One of my favorite museums in D.C. is also the one I least get to take my groups to: The National Museum of the U.S. Navy. Tucked inside the Washington Navy Yard at the southern end of Barracks Row, it lays out the 245 year history of those who have fought for our country on the high seas, in spite of it always trying to kill you. From the early wooden ships that helped defeat the British Navy in the Revolutionary War to diving bells with which Navy personnel plumbed the depths of the ocean, it is all displayed here in an engaging – if slightly dated – manner. It has fulfilled this task since 1963, though museums have been part of the Navy Yard since the Civil War.
Even its location is historic: The Navy Yard has its origins even before Washington became the federal capital in 1800, and the building it is housed in was built as a gun factory, one of the yard’s principal missions throughout the 20th century.
Unfortunately, its location is also its weak spot. In order to get into the Navy Yard, you need to request permission, and organizing this for a bus group is no small feat.
There has long been talk of doing something about this, and it looks as if – finally – something will happen. On October 13, Secretary of the Navy Braithwaite announced that there will be a new museum built, located not in the old gun shop, but instead in a brand new, purpose-built building just outside the present perimeter of the Navy Yard, making it accessible for all. (Click here to read our tweets about the announcement.) While the final location has yet to be determined, it will be located on land that historically belonged to the Navy Yard and that is currently earmarked for other use. The renderings show it just inside what used to be the brick wall surrounding the Navy Yard.
Retired Rear Admiral Cox, director of Naval History and Heritage Command, had this to say: “The Washington Navy Yard has been an integral member of the Capitol Hill community since 1799. Capitol Hill residents helped build the facility two hundred years ago, they worked on the Yard one hundred years ago and today, the preferred site for the new National Museum for the US Navy is near the Washington Navy Yard.”
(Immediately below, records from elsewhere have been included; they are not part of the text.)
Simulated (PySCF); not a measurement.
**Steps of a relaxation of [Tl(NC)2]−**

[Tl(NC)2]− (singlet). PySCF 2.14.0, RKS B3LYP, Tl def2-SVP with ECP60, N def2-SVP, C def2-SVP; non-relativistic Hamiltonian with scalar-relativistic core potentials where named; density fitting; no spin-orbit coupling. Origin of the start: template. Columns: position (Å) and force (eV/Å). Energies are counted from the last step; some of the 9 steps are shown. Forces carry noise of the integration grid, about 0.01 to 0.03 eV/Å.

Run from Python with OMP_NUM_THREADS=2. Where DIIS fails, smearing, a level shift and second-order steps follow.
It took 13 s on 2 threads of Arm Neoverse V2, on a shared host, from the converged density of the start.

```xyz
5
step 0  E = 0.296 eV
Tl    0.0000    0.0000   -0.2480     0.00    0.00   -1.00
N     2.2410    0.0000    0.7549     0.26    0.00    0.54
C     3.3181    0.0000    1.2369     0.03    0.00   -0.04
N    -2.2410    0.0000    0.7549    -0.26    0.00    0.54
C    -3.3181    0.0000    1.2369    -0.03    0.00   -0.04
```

While the mission – to tell the story of the Navy – remains unchanged, one addition promises to make the new facility of great interest to the Capitol Hill neighborhood: To tell not only the story of the Navy, but also of the Washington Navy Yard and its place, and importance to, the surrounding community.
Since Navy Yard Hill is the first neighborhood in the city of Washington, it deserves to be properly explained in the new museum. In doing this, the museum plans to tell the stories of not only those men and women, white and African American, who built and worked in the Navy Yard, but also their impact on the schools, churches, and masonic lodges surrounding the yard.
Meanwhile, the history of the Navy Yard itself will extend beyond the simple explanation of which material was produced and used there, but look at how the community used the wharf for private purposes, or was there to take part in historic moments.
But for now, it is all still in the future. While planning for this new venture begins now, with a groundbreaking scheduled for 2023, the opening is not until five years from now. As Cox said, “I’m looking forward to welcoming the Capitol Hill community to the new museum when it opens on the Navy’s 250th birthday in 2025.”